FSC widening probe on cryptocurrency exchanges
The top financial regulator is teaming up with prosecutors to widen their ongoing probe into domestic cryptocurrency exchange operators with a senior Financial Services Commission (FSC) official calling on regulators worldwide to coordinate policies on crypto-assets
"Following a request by the Financial Supervisory Service (FSS) and the prosecution to address growing anti-money laundering compliance concerns and possible abuse of cryptocurrencies in money laundering and fraud, the FSC is looking into exchanges' corporate accounts opened in local banks," an official said Sunday.
The official said Bithumb appears to be among the primary targets of an expanded investigation, though he declined to elaborate.
While new FSS governor Yoon Suk-heun stated that he will look to ease regulations on domestic cryptocurrency trading, saying, "there are some positive aspects to cryptocurrencies"; the FSC is continuing its hard-line stance.
FSC regulates policies, while the FSS examines and supervises financial institutes under the former's supervision.
The official said collaboration with the FSS on cryptocurrency policies is part of efforts to find common ground, as inspections of financial issues have different scopes. "It's untrue that the FSC has a different that the FSS regarding cryptocurrencies."
UPbit, Korea's top cryptocurrency
exchange, was raided and is now being investigated by police, leading to panic selling that eventually affected the global market. South Korea is the world's third-largest cryptocurrency market in terms of daily transactions.
"The FSC is collaborating with authorities in other countries. Our latest findings show that the domestic exchange faked its balance sheets and deceived investors. The FSC is checking UPbit's computer system with prosecutors and the FSS to audit the exchange's virtual currency holdings," said another official.
The U.S. Securities and Exchange Commission (SEC) has launched a probe into cryptocurrency business. It currently has sent an unknown number of subpoenas and information requests to advisers and technology companies active in the U.S. market.
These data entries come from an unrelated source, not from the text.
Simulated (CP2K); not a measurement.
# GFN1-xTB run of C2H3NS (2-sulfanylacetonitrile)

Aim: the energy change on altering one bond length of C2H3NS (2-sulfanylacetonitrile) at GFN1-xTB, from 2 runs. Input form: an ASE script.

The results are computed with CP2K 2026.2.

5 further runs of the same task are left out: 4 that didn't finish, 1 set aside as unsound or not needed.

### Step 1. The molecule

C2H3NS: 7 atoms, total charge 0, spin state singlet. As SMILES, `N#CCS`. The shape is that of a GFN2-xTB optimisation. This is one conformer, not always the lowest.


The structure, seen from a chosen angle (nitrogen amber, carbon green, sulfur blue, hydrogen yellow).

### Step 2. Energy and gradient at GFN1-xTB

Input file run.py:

FSC Vice Chairman Kim Yong-beom stated the agency doesn't oppose the idea that
blockchain technology would alter physical banking and financial services. He said the FSC is weighing the benefits of cryptocurrencies being used as a payment tool.
"Regarding the unique nature of cryptocurrencies, each country has its own assessment. That means an international discussion and cooperation among regulators to come up with policies on
crypto-assets is necessary. We are seeing a steady development of blockchain technology thanks to its greater accessibility and efficiency. Because this technology has the potential to shake up today's regulations on securities, regulators have to respond to such a looming challenge," he said.